Modern technology is changing the face of political action, making it easier for large groups to mobilise against regimes, as seen in the short-lived Arab Spring. It also enables dictators to track opponents more successfully than even the feared Stasi in East Germany. Right now, it feels like the tyrants are ahead in this game. 

Shortly after the full-scale Russian invasion of Ukraine in February 2022, a friend said to me that he was praying for Putin’s death or downfall. I asked him how sure he was that the person who replaced Putin would be better. If the pragmatic route for toppling a dictator involves strengthening different elites and empowering the masses, the likelihood is that the elites will take over, not the masses. Dictators never allow the components of civil society to form; democratic institutions take decades to build.  And they rarely anoint successors in advance, for fear alternative power bases are created. When dictators fall, it usually leads to initial chaos and violence before another elite can establish itself from which a new dictator will emerge.   

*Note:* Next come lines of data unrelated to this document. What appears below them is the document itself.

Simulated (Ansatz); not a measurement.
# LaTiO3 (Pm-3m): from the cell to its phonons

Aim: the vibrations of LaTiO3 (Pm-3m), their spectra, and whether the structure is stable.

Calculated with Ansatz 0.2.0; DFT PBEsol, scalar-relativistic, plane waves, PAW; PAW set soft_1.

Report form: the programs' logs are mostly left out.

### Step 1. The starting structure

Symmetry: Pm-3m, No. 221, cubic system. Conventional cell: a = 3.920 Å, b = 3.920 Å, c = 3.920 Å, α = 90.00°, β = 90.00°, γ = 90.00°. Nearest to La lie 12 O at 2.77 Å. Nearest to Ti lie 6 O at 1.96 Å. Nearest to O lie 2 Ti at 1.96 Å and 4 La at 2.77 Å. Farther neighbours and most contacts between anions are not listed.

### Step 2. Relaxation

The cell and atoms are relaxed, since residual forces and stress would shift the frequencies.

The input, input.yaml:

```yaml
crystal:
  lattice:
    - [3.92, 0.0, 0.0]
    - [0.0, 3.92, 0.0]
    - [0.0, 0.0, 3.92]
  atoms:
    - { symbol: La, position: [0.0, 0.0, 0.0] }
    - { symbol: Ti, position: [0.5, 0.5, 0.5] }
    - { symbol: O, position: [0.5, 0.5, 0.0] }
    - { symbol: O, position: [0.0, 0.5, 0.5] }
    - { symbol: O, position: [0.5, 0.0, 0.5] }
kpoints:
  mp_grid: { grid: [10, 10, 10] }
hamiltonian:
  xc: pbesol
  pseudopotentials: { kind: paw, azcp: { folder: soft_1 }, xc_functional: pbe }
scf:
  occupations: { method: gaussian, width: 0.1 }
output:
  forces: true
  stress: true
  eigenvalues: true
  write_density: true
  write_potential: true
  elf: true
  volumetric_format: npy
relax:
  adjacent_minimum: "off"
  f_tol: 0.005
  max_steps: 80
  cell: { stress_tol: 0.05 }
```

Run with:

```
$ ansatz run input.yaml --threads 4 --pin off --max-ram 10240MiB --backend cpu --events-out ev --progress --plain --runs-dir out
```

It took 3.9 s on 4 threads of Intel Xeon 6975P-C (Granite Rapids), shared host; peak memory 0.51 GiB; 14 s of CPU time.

In her inspired song of praise at the news she would give birth to the long-awaited Messiah, Mary observes how God ‘has brought down the powerful from their thrones and lifted up the lowly’.  It is a role reversal typical of St Luke, recorder of Mary’s song, a gift of eschatology many want realised today, not just in the world to come.  When the powerful are brought down from their throne today, they are typically replaced by the next most powerful person, and if the throne remains vacant or is contested, what follows often feels like the spirit that went out of a person in Matthew Gospel returning with seven other spirits more evil than itself, meaning ‘the last state of person is worse than the first’. 

This need not be a counsel of despair, but a call to informed intercessory prayer which is short on controlling advice for God’s geo-political strategy, and long on the wisdom and patience of the one throne that endures.